Bug in a Rug tests M. C. Escher-inspired point-remapping on a 2D raster image: a drawn height field shifts source pixels to simulate depth, while proving that color changes are part of the illusion, not decoration.
Dragging writes height into the source map. Each stroke starts at zero height, fades up to the active brush, and leaves a persistent raised trail. The toy then remaps source pixels and adds brush-side tint, shade, and rimlight cues from the same height data.
The effect is readable only when geometry and color agree. Black areas and flat-color areas can destroy the depth cue because there is no local texture for the remap to reveal; the brush needs tint, shade, and a restrained rimlight to help a flat raster image read as a raised surface.
This is not an Escher reconstruction, but it touches the same broad idea of a picture being governed by a coordinate map. Escher's Print Gallery has been studied as a mathematical image transformation, and his circle-limit work is often discussed as a distorted map of hyperbolic space. Bug in a Rug keeps the idea much smaller: source-image coordinates in one raster image are lifted by a brush-written height map, projected, tinted, shaded, and drawn back to the screen.
- This toy follows earlier image-warp sketches but replaces the failed field warp and pasted-box attempts with a projected mesh.
- The interaction is narrowed to a brush-written height map, per-stroke projection direction, brush falloff, and the Gum texture.
- The current purpose is to test whether 2D raster point-remapping can simulate depth, and where the illusion fails when source color or brush tint/shade is removed.
- The built-in image is Gum, supplied by Shane Curry for this demo.
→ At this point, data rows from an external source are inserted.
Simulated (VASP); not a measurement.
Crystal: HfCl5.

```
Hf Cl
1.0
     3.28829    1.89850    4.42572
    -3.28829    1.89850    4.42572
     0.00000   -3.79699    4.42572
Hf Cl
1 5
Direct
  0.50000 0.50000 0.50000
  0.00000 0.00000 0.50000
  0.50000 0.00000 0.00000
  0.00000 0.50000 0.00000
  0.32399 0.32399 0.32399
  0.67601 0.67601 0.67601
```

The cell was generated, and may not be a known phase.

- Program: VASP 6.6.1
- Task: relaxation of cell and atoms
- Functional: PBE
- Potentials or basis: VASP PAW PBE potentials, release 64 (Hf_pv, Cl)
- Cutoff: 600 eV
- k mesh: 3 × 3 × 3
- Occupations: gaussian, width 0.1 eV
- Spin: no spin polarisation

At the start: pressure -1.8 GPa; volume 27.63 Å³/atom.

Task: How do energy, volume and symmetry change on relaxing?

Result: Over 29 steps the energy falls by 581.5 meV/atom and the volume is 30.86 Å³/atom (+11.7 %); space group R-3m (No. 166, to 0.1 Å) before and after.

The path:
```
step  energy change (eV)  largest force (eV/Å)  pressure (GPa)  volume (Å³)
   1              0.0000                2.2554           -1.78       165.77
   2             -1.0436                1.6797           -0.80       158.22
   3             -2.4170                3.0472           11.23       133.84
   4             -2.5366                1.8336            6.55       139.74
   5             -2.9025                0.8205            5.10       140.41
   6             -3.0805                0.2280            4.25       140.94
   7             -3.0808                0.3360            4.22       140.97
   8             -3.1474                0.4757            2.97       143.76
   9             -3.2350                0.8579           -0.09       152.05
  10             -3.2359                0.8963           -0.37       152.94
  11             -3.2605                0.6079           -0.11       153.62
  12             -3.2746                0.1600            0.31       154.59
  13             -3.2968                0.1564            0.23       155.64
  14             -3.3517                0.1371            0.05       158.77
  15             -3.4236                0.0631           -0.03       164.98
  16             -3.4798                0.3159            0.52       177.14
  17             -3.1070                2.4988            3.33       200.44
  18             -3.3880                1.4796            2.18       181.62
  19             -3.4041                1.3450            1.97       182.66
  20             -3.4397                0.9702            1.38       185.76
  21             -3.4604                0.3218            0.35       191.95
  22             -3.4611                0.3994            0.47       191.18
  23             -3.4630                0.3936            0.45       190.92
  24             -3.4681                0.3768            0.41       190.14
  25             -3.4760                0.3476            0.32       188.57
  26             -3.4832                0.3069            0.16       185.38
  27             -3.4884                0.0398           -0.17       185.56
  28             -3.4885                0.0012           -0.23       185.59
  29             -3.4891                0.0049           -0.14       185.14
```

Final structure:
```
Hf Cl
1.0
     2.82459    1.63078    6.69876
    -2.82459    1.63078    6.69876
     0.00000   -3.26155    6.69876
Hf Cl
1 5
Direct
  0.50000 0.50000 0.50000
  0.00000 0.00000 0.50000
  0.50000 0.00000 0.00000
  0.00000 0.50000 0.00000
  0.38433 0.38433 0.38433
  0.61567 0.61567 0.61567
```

- Escher and the Droste effect documents the mathematical structure behind Escher's Print Gallery.
- EscherMath on hyperbolic geometry describes the circle-limit prints as distorted maps of hyperbolic space.
Shane Curry, "Bug in a Rug," https://shanecurry.com/lab/toys/bug-in-a-rug/, published 2026-05-01.
Nothing is hiding under the picture except one raster image, a height-map array, a coordinate remap, and the color cues needed for that remap to read as depth.